My Nightwatch column from last Friday's Day and Night magazine...
GUILT is an unwelcome guest on a night out. It is an emotion best saved for the morning after. It's going to come unannounced anyway, letting itself in with the key you meant to get back from your ex.
It will sneak up the stairs, stand drooling over your pillow for a moment and then yell in your earhole: 'I KNOW WHAT YOU DID LAST NIGHT!'
Ah yes, guilt. The horrors, the shakes, the frantic scramble for the Solpadeine followed by a grab for the phone to see who was texted, what was texted and what planet of inappropriateness you were on at the time.
It ain't nice, but it's like penance for throwing caution and all three sheets to the wind the previous evening. It helps us to say, hand on heart, 'Never again' and mean it for at least four working days.

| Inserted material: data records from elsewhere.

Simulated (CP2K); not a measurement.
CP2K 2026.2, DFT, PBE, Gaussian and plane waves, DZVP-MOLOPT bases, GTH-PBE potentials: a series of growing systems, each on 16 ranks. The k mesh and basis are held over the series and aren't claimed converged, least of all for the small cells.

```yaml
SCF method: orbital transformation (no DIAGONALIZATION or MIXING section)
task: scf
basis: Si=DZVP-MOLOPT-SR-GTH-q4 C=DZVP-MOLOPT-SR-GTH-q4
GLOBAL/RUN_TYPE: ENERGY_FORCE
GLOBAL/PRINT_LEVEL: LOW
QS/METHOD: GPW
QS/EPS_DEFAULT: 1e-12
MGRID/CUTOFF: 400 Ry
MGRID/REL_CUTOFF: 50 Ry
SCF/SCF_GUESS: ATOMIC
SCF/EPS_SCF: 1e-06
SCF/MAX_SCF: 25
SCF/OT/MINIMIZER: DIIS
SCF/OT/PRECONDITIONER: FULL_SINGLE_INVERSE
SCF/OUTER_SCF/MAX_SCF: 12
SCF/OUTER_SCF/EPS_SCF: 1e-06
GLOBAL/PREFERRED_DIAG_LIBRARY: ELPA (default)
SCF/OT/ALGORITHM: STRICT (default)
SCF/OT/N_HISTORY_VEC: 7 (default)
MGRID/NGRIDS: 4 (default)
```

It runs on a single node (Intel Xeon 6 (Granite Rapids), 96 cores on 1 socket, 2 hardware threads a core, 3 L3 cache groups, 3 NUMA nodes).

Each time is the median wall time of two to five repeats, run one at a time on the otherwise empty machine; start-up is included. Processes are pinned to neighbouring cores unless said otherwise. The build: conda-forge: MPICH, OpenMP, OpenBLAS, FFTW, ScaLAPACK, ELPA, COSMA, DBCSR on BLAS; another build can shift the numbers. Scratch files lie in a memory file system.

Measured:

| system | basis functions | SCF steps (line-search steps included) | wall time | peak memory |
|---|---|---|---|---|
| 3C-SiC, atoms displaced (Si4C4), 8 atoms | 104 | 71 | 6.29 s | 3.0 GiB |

What is pointless is feeling guilt before you've actually done something wrong. I get it when I throw up a deadline for a dinner date. It makes the crème brulee stick in the throat. (Ed: What?! You told me you had to rush your pregnant friend to Holles Street that time you were late last week.)
Ahem, I mean, I can imagine that kind of thing might make one feel guilty. Please don't fire me. Then there is the particular type of seasonal guilt that comes into play about the time my hayfever kicks in every year.
The nights, theoretically, are balmier. The risk of developing frostbite or being hailstoned to death is, theoretically, negligible. It's that wonderful time when al fresco drinking becomes de rigueur.
This also means that the chances of being asked for spare change five times in an hour are pretty high.
A friend more cynical than I describes it thus: in summer, in Dublin, each pub has two bars. There is the one inside and the one outside, which my friend calls the sushi bar.
Apparently, you see the exact same people pass in the exact same order at regular 20-minute intervals, asking for change or a cigarette. It's like watching the same bit of tuna go past on loop, and you're trying not to catch the tuna's eye.
As my friend is one of these sad old gits who insists on sticking to the same pub in a city full of watering holes, I'll have to take his kerbside observations as reliable.
My friend is somewhat hardened to these regular appeals to his benevolence. He has decided to give money only to the old lady with the shopping cart and a polite but firm 'No' to the others.
Me on the other hand? I take my gin with a rather large slice of guilt in it. I don't want to be hassled, but then I feel bad for not wanting to be hassled. I can't blame some down-on-their-luck person for noticing how many drinks I have in the space of an hour and how I could well afford to spare them the price of one.
Oh I know, poor me, what a dilemma for the person who does actually have a bed to go home to. Seriously though, what do you do?
I just holidayed in Italy -- again, doesn't your heart bleed for me -- and spent a night in Milan watching the beautiful people at a bar so cool I thought I was going to be thrown out any second for parting my hair on the wrong side.
These hipsters had an 'interesting' way of dealing with unwanted approaches from outside the velvet rope -- scream at them until they went away. Clearly, that's not the way to go.
Nor is staying inside the pub an option. That would just make me feel guiltier still.
I guess the only thing for it is to either give with good grace or stop feeling bad about saying no. Alternatively, I might spend the rest of the summer hiding behind my friend.